While I was reading this book, something nagged me, reminding me of Clarke's famous solo 1951 The Sands of Mars. One major character in Sunstorm is the stellar astronomer Mikhail Martynov, a fortysomething who had the misfortune to be born gay in the repressive environment of Vladivostok, later in life Martynov taking advantage of his brains and the mobility provided Russia's citizens by their countryside membership in the Eurasian Union to flee, by which time he had lost all interest in romantic dalliances. The major protagonist in The Sands of Mars is the British writer Martin Gibson, an accomplished journalist who had an affair with a young woman when he was younger, suffered a nervous breakdown for some unspecified reason, and then went on to international--and interplanetary--success as a happily single man.
Thinking back over the Clarke novels I've read, I find myself hard-pressed to recall any prominently heterosexual characters. In 2001 and that book's sequels, for instance, both Heywood Floyd and Dave Bowman are written as having had heterosexual relationships safely displaced, whether to the comfortably distant past or offstage. The only depiction of a functioning heterosexual relationship that I can think of in Clarke's books is in 1986's The Songs of Distant Earth, between an Earth-born human crewman and a Thalassan colonist. (The original short story is available here.) Even that is compromised by the crewman's decision to leave for the distant world of Sagan Two while leaving his lover, pregnant with his child, behind.
It isn't as if Clarke wrote more convincing gay relationships, or any sort of convincing and enduring relationships at all, in his major novels. Re-reading some of them recently, I've noticed that the relationships he does show--yes, even in The Songs of Distant Earth--strike me as hollow and unconvincing, as reiterations of conventional wisdoms in properly purple prose. Ryan Bigge observed that the fiction of Douglas is marked by a similar lack.
I have always found the weakest, vaguest sections of his novels to be those all-too-rare paragraphs that portray male-female relationships. (Which, obviously, is not to suggest that gay writers can't accurately describe such relationships. To argue that being gay excludes a writer from discussing heterosexuality is equivalent to saying that a male author is incapable of creating a convincing female protagonist or vice versa).
But even Doug seems to silently acknowledge his deficiencies in this department. One tactic is evasion, evidenced by Generation X's Andy stating "Claire and I never fell in love, even though we both tried hard. It happens." Many Doug protagonists -- the characters most likely to embody portions of Coupland -- are single. These supra-observant eunuchs express their love and loss through other characters.
Another tactic of Coupland's is romance rushing, like the following example from Shampoo Planet: "The experience had made Anna-Louise, well, randy, and I was summoned to her apartment. By midnight, hours later, we were both lying blissfully on her futon, under the down coverlet, her face and body like a recently vacated carnival site, disconcertingly unchanged by the burst of life so recently bubbling on top."

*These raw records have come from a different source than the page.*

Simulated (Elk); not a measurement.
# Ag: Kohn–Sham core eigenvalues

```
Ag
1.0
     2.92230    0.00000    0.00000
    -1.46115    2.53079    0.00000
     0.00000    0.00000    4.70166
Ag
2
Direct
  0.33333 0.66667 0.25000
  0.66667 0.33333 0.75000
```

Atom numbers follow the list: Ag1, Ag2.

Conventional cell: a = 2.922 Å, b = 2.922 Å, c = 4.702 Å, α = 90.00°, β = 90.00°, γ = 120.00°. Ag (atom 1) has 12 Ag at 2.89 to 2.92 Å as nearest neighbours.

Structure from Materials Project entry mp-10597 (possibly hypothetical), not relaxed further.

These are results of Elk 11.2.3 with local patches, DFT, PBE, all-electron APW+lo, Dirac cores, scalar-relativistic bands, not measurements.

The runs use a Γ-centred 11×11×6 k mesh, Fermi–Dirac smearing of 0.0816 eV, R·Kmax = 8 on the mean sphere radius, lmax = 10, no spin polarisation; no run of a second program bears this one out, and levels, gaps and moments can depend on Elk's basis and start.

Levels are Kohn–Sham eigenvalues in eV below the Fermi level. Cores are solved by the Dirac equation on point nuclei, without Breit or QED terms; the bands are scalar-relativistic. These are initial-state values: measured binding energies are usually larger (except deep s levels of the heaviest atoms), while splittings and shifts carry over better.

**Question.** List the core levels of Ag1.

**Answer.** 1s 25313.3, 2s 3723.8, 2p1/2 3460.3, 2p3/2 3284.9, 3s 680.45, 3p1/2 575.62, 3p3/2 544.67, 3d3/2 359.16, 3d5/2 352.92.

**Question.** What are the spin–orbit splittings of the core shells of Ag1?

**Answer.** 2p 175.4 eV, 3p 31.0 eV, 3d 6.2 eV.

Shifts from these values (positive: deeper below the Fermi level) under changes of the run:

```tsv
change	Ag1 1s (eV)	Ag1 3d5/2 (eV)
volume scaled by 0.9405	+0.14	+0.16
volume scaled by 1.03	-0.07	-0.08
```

Many of Doug's characters are tentative romantics. "I would like to fall in love again but my only hope is that love doesn't happen to me so often after this," notes a character in Life After God. "I'm new at this love thing," says Dan from Microserfs. (Interestingly, Dan and Karla never consummate their relationship. But then again, it is a novel about computer geeks. :)
Even more interesting is Bug from Microserfs. Half-way through the novel he suddenly blurts out that he's gay: "I've been 'inning' myself for too long," he said, "and now it's time to out myself. It's something you'll all have to deal with, but believe me, I've been dealing with it a lot longer than you."
(Yes, Coupland is.) While I certainly don't claim to be as good a writer as either man, looking back at some of the short stories I'd written before I clued in I noticed the same kind of tendency towards a certain flatness, an overintellectualizing of passion that removed the emotion that my characters should have been communicating from my readers. Things make so much more sense now.
This topic didn't attract my interest only tangentially because of Clarke's sexual orientation. Once I noticed the pattern, it raised an important question in my mind about the genre of science fiction. Clarke is unquestionably a classic writer of science fiction, one of the few writers still alive and still active in his field. Clarke, it's safe to say, is one of the writers in science fiction's canon, a model for his successors and contemporaries. Clarke does have his weaknesses when it comes to relationships, for whatever reason. From my readings of other science fiction novels--other novels by classic writers, other novels written by my contemporaries--I think that this weakness is common to the genre as a whole. Evasion, romance-rushing, tentative romance: All of these tactics are common whenever science fiction writers try to deal with romance.
This, perhaps sadly, isn't as common as it should be. Perhaps I'm reading the wrong books, perhaps I'm jaded, but human relationships generally seem to be neglected in science fiction in favour of exciting ideas or new technologies. Science fiction is a literature of ideas, I grant that, but isn't it literature first and foremost? What does it say about science fiction's writers and readers when no one notices this? What does it say about the future of the genre itself?
UPDATE (10:23 PM) : Crossposted to rec.arts.sf.written, and minor typo corrected.